Limit of (2-sqrt(x))/(3-sqrt(2x+1)) as x approaches 4 - Simple Limits Question

[Yalladoonia]

Homework Statement

Evaluate the following limit
[itex]
\displaystyle\lim_{x\rightarrow 4} {\frac{2-\sqrt{x}}{3-\sqrt{2x+1}}}[/itex]

Homework Equations

lim x -> 4

The Attempt at a Solution

i tried change of variables so i get [itex]√2x+1 = u[/itex]
then i rearranged that to get [itex]u^2-1/2[/itex]
And i rearrnage original equation and i get this..
[itex]-(u^2-7)/3-u(u^2-1/2)[/itex]

Sorry i am new with this latex thing .. i don treally konw how to use it the sqrt thing so i just lay it out this way

 

[Yalladoonia]

I am really unsure of how to use this latex thing... but personally i think my attempt at the solution is all garbage so if anyone could guide me on the right path that would be help ful

 

[dirk_mec1]

Multiply with the nominator and denominator with 3+sqrt(4x+1)

 

[BiGyElLoWhAt]

Or l'hopital's?

Multiply with the nominator and denominator with 3+sqrt(4x+1)

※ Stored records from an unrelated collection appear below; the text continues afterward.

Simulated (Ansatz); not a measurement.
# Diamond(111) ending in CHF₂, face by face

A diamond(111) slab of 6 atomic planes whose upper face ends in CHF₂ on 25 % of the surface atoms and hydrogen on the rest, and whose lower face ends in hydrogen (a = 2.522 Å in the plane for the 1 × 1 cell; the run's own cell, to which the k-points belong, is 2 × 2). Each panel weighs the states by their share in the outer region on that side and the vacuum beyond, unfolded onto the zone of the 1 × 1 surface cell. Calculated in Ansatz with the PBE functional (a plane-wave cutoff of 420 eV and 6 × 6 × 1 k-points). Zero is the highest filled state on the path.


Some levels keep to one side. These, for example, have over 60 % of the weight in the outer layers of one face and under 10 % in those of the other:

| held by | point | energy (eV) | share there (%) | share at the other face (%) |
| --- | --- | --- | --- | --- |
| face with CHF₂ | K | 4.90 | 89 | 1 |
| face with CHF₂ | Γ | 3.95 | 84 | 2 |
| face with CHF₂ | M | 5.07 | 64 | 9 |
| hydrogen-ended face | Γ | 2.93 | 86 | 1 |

##\frac{2 - \sqrt{x}}{3 - \sqrt{2x + 1}}\frac{3+\sqrt{2x+1}}{3+\sqrt{2x+1}}=\frac{(2-\sqrt{x})(3+\sqrt{2x+1})}{9 - (2x +1)}##
which still has a divide by zero error as x->4

 

[Yalladoonia]

i think l'hopitals is derivatives, i haven't learned that yet I am only allowed to use limits

 

[Mark44]

You need to rationalize both the numerator and denominator. To do this, multiply by the following:
$$ \frac{2 + \sqrt{x}}{2 + \sqrt{x}} \cdot \frac{3 + \sqrt{2x + 1}}{3 + \sqrt{2x + 1}}$$

When you do this, you get something that you can simplify and then take the limit.